Supporting Democracy,
Freedom of Speech,
and Political Rights

We are at War with Communism

    [1968]
 


John A. Stormer


Two weeks after Lee Harvey Oswald killed President Kennedy on the streets of Dallas, Texas, FBI Chief J. Edgar Hoover warned America with these words:
    We are at war with communism and the sooner every red-blooded American realizes this the safer we will be.[1]
The communists are waging their war against the United States on many fronts - with a variety of weapons. Fire­bombs and sniper bullets are used in the streets of America - missiles and MIGs in Vietnam. Filthy books, dirty movies, and burned draft cards are weapons in the communist war to corrupt America's youth. Less spectacular, but equally deadly battles are being fought with legal briefs before the Supreme Court of the United States.

J. Edgar Hoover issued his warning in December 1963. Since then...
    ... Red bullets have killed three times more Americans in Vietnam than were were killed in the Revolutionary War, the War of 1812, the Mexican War, and the Spanish-American War combined.[2]
As these Americans died in Vietnam, firebomb throwing mobs, led by communist-agitated and trained revolutionaries, killed over 150 people, injured several thousand others and destroyed property worth $1-billion in 100 American cities. America is not winning the war with communism because America's people seem strangely unable - or unwilling - to face the fact that we are at war. America is losing the war with communism because the President, the Congress, and the Supreme Court won't decide which side they should be on. Unbelievable? Consider this strange sequence of events:

On July 28, 1965, President Lyndon Johnson told a nation­wide TV audience that America was undertaking a massive military buildup in Vietnam to deal the communists "death and desolation" if that must be the path to a just peace.[3] Within 30 months, nearly 150,000 young Americans were killed or wounded in the effort.

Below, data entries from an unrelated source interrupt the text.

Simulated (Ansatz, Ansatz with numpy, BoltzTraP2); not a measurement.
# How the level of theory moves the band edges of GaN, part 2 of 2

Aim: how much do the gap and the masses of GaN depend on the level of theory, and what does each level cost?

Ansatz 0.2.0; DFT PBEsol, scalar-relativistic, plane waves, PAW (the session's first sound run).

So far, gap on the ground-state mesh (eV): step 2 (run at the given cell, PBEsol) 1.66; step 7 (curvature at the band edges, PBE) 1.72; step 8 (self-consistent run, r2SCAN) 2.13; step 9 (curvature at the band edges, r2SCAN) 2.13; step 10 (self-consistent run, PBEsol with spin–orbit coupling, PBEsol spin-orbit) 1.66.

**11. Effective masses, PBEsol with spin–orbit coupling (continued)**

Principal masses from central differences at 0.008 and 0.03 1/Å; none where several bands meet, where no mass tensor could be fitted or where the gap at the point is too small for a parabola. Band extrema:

By sending these men to fight in Southeast Asia, President Johnson seemingly recognized communism as an enemy. However, as they suffered and died his administration...
    ... made agreements to sell or give the Soviet Union and her communist satellites hundreds of millions of dollars worth of food, electronic computers, chemical plants, oil refinery equipment, airborne radar apparatus, jet aircraft engines, machine tools for an $800-million auto assembly plant, and military rifles.[4]
Each of these shipments were designated as "non-­strategic" by Washington. However, they all increased the war-making potential of Soviet industry at a time when Russian factories were the major source of supply for the guns, bullets, MIG airplanes and surface-to-air missiles the Viet Cong was using to kill thousands of Americans.

As young Americans fought against communism in Viet­nam, the Supreme Court of the United States...
    ... gave communists the right to teach in America's public schools by declaring a New York state law against communist teachers unconstitutional. Jobs in defense plants were also opened to members of communist action groups by Supreme Court decision.[5]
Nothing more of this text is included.